Those among you who, like myself, indulge in narcissism in much the same manner Kirstey Alley indulges in five course meals will at some stage presumably have whittled away idle hours with the Which Actor Will Play Me in the Undoubtedly Scintillating Movie of My Life game. Personally, I’ve often pictured Richard E. Grant in the title role. The man is not Olivier, no, but Grant is a fine and entertaining character actor, specialising in parts that require a certain amount of eccentricity and/or sneering; perfect for a vehicle like Jon: The Bastard who Blogged, which would hardly demand Stanislavskian rigour from its lead. That said, when it comes to selecting writers and directors for my epic, three-part bio-pic, Grant wouldn’t even be in the top fifty.
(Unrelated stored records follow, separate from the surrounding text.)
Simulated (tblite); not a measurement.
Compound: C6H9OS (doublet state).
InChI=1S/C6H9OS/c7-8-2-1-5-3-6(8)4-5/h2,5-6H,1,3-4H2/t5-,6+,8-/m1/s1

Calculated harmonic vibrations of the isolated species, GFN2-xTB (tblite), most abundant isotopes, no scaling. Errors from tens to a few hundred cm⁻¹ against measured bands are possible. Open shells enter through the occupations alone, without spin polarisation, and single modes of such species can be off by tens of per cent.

Via the usual concerted effort of lies and double-dealing, I managed to wheedle my way into a preview screening of Wah Wah - both auto-biography and Grant’s first foray into directing - last week, and afterwards had the opportunity of listening to him briefly outline some of the structural and thematic choices he made for the film. This is an advantage which later audiences will sadly lack: in taking the time to justify his thought processes, Grant was charming, witty and eloquent – everything his film was not – and went a long way towards validating his decisions as director – which by itself Wah Wah sadly does not manage to achieve.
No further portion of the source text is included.